Social Security · Claiming Strategy

Should I Take Social Security at 62, 67, or 70?

As of 2026 Reflects 2026 benefit figures 9 min read

The Short Answer

There is no single right age. Claiming at 62 permanently reduces your benefit by about 30%. Claiming at your full retirement age of 67 gives you 100% of what you earned. Delaying to 70 increases it by 24%. The right choice depends on your health, whether you need the income now, your marital status, and whether you are still working. For most people in good health with other income, waiting pays off. For those with health concerns or an immediate need, claiming earlier can be the right call.

This is one of the most consequential financial decisions of your life, and it is largely irreversible. The difference between the best and worst choice for your situation can exceed $100,000 over a retirement. The good news: once you understand the actual mechanics, the right answer for you becomes much clearer.

Here is what each claiming age actually pays, the break-even math that determines when waiting pays off, and the four questions that decide it.

How much does Social Security pay at 62 vs 67 vs 70?

Your full retirement age (FRA) is the baseline. For anyone born in 1960 or later, that age is 67.1 Claiming before FRA reduces your benefit permanently; delaying past it increases your benefit permanently. Here is how the three common claiming ages compare, assuming an FRA of 67.

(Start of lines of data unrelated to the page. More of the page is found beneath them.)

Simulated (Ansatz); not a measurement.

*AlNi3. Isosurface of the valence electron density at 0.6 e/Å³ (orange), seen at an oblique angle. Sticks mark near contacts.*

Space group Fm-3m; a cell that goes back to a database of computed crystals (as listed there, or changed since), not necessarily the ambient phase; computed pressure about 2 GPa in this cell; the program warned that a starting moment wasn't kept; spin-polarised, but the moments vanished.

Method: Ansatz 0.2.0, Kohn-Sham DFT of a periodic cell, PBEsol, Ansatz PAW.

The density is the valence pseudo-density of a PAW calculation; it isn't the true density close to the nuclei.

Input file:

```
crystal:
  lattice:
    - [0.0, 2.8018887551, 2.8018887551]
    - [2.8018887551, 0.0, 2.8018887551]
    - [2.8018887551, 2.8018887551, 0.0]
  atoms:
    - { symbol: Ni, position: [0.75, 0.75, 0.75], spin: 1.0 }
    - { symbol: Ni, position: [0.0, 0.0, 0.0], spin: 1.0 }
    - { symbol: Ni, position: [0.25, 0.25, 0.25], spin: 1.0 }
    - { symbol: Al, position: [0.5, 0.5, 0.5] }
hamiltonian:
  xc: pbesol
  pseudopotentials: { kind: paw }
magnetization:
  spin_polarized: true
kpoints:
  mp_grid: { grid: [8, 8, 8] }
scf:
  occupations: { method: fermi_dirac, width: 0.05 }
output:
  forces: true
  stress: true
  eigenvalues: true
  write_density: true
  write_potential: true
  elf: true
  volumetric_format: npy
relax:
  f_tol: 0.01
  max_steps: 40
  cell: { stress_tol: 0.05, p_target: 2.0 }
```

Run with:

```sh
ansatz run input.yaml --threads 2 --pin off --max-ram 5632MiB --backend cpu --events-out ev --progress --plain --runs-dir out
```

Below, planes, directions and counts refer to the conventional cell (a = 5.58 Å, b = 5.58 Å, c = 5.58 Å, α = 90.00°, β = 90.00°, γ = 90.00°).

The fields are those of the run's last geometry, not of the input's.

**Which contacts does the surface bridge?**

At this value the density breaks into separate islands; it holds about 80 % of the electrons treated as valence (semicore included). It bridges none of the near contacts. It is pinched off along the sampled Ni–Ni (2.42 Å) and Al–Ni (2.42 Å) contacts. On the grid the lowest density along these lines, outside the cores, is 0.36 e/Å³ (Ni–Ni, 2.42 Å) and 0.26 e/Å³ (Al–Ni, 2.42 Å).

Claiming age% of full benefit2026 maximum benefit
62 (earliest)About 70%$2,969/month
67 (full retirement age)100%$4,152/month
70 (maximum)124%$5,181/month

Those maximum figures, published by the Social Security Administration for 2026, apply only to people who earned at or above the taxable wage cap for at least 35 years.2 Most people receive less (the average retired worker collects about $2,076 per month in 2026), but the percentages hold regardless of your benefit size: claiming at 62 locks in roughly 70% of your full benefit, and waiting until 70 locks in 124% of it.2

How is the early claiming reduction calculated?

The reduction is not arbitrary. According to the Congressional Research Service, for each of the 36 months immediately before your full retirement age, your benefit is reduced by five-ninths of 1% per month (about 6.67% per year). For each month earlier than that (more than 36 months before FRA), the reduction is five-twelfths of 1% per month (5% per year).3

For someone with an FRA of 67 claiming at 62 (60 months early), that math works out to a 30% permanent reduction. Claiming at 65 instead of 67 produces about a 13.3% permanent reduction.3 The word that matters most here is permanent: the reduced amount is what you receive for the rest of your life, and it becomes the base on which all future cost-of-living adjustments are calculated.

What is the break-even age for waiting?

The break-even age is the point at which the larger checks from waiting overtake the total dollars you would have collected by claiming early. If you claim at 62, you get more checks, but smaller ones. If you wait, you get fewer checks, but larger ones. The break-even point between claiming at 62 and waiting until full retirement age typically falls around age 80 to 81.

This is why life expectancy is central to the decision. Average US life expectancy is approximately 78 for men and 81 for women, which places the break-even age right in the middle of the range most people will reach.4 If you live past your break-even age, waiting wins. If you do not, claiming early wins. Since you cannot know your exact lifespan, the decision becomes a judgment about your health, your family history, and your tolerance for that uncertainty.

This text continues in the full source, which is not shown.